Pure annihilation decays of $B_s^0 \to a_0^+ a_0^-$ and $B_d^0 \to K_0^{*+} K_0^{*-}$ in the PQCD approach

TL;DR

This paper calculates branching ratios and CP asymmetries for pure annihilation B meson decays involving scalar mesons using PQCD, predicting measurable effects that can shed light on scalar meson structure and decay mechanisms.

Contribution

It provides the first detailed PQCD-based predictions for these specific pure annihilation decay modes, including the impact of twist-3 distribution amplitudes on CP violation.

Findings

Branching ratios are around 10^{-6} to 10^{-5}.

Gegenbauer polynomials significantly affect CP violations.
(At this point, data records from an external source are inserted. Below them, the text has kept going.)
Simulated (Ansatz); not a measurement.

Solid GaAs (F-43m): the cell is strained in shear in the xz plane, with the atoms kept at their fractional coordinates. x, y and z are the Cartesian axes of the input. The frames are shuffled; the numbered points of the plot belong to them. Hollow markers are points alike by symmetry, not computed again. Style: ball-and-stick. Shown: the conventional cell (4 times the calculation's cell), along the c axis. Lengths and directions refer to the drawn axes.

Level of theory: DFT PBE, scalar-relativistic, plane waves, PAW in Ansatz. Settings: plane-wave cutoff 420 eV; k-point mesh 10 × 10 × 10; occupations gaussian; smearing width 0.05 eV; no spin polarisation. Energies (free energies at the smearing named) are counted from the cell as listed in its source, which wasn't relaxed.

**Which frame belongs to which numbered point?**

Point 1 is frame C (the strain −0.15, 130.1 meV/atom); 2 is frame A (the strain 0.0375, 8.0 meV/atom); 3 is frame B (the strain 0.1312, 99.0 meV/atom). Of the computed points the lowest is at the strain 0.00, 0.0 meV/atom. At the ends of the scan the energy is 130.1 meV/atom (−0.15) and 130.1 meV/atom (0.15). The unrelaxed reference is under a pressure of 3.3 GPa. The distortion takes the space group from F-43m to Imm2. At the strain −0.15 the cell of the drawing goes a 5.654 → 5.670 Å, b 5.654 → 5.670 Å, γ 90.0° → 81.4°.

Predictions are testable at LHCb and Belle-II.

Abstract

We study the {\it CP}-averaged branching fractions and the {\it CP}-violating asymmetries in the pure annihilation decays of $B_s^0 \to a_0^+ a_0^-$ and $B_d^0 \to K_0^{*+} K_0^{*-}$, where $a_0\;[K_0^*]$ denotes the scalar $a_0(980)$ and $a_0(1450)$ [$K_0^*(800) ( {\rm or}\; \kappa)$ and $K_0^*(1430)$], with the perturbative QCD factorization approach under the assumption of two-quark structure for the $a_0$ and $K_0^*$ states. The numerical results show that the branching ratios of the $B_d^0 \to K_0^{*+} K_0^{*-}$ decays are in the order of $10^{-6}$, while the decay rates of the $B_s^0 \to a_0^+ a_0^-$ modes are in the order of $10^{-5}$. In light of the measured modes with the same quark components in the pseudoscalar sector, namely, $B_d^0 \to K^+ K^-$ and $B_s^0 \to \pi^+ \pi^-$, the predictions for the considered decay modes in this work are expected to be measured at the Large Hadron Collider beauty and/or Belle-II experiments in the (near) future. Meanwhile, it is of great interest to find that the twist-3 distribution amplitudes $\phi^{S}$ and $\phi^{T}$ with inclusion of the Gegenbauer polynomials for the scalar $a_0(1450)$ and $K_0^*(1430)$ states in scenario 2 contribute slightly to the branching ratios while significantly to the {\it CP} violations in the $B_d^0 \to {K_0^*}(1430)^+ {K_0^*}(1430)^-$ and $B_s^0 \to a_0(1450)^+ a_0(1450)^-$ decays, which indicates that, compared to the asymptotic $\phi^S$ and $\phi^T$, these Gegenbauer polynomials could change the strong phases evidently in these pure annihilation decay channels. These predictions await for the future confirmation experimentally, which could further provide useful information to help explore the inner structure of the scalars and shed light on the annihilation decay mechanism.